Details, Devil in

This may come as a shock, but I'm not perfect and have, in fact, plenty of room for improvement. A host of people, some more kindly than others, have pointed out a number of my failings, and sometimes I choose to do something about it and sometimes I don't.

I have quirks, habits, and indiosyncrasies that drive some people nuts. I sometimes care a lot about these things and keep doing them because of that effect, or some other reason. It may be something as simple as "I like it," or it may be more involved. For a spell, I would write notes on the back of my hand, and I would do this when employed as a Director and it was thought that I should use my Palm for that purpose. No one else had a Palm back then, and I imagine they wondered why I did that.

I did it because I liked people who wrote on their hands. I thought it unassuming.

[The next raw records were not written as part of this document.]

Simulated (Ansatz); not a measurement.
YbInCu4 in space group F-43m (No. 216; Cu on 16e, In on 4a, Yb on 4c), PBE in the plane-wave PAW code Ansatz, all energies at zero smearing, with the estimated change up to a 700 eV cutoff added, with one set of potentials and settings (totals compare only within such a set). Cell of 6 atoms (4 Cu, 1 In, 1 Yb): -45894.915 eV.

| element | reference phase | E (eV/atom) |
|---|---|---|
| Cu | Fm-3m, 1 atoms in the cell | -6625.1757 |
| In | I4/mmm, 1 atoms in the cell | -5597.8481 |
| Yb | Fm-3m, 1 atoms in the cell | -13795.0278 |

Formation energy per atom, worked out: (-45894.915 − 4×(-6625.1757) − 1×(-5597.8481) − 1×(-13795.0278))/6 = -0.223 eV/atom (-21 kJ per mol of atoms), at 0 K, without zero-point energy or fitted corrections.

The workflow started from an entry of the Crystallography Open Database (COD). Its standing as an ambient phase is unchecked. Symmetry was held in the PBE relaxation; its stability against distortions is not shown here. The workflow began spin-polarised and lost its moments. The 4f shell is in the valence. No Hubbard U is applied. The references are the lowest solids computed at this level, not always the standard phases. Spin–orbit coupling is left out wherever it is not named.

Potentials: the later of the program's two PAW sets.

When I first met my future ex-wife I owned one pair of shoes. I was working in an office then, as I always have, and they were a pair of black steel-toed work shoes. I wanted, but didn't get, the model with the ripple sole for work on concrete. By the time she met me I'd had them for a good time, had never polished them, and they looked like a pair of work boots should look.
It didn't even require a special event, like a birthday, for her to give me a few gifts. I liked that about her, since I was constantly buying gifts for no reason, too. She bought me some clothes, a sweater and some polo shirt, and with them a pair of white loafers.
As our relationship and my sartorial knowledge increased, she would frown at my shoelaces, which I'd never bothered to keep straight in my life. She'd wince looking at the twisted ribbons running between my eyelets, and eventually told me that I had to keep my laces straight.
It had never occurred to me--honestly!--that anyone would go through the bother of straightening their shoe laces. I'd never noticed, not conciously, if anyone's laces were neat, but it was a lesson I learned. The other lesson about shoelaces I may write about another day, but it's an emotional one for me.

Yesterday I felt I should look good, or, at least more presentable than I usually do. I slipped into my green Chucks and noticed the shoelaces were a disaster. Old, streaked, and twisted like a licorice. I loved it.

1 comments:

cybele said...

I liked your green tennies, they looked like soft, happy dog's ears.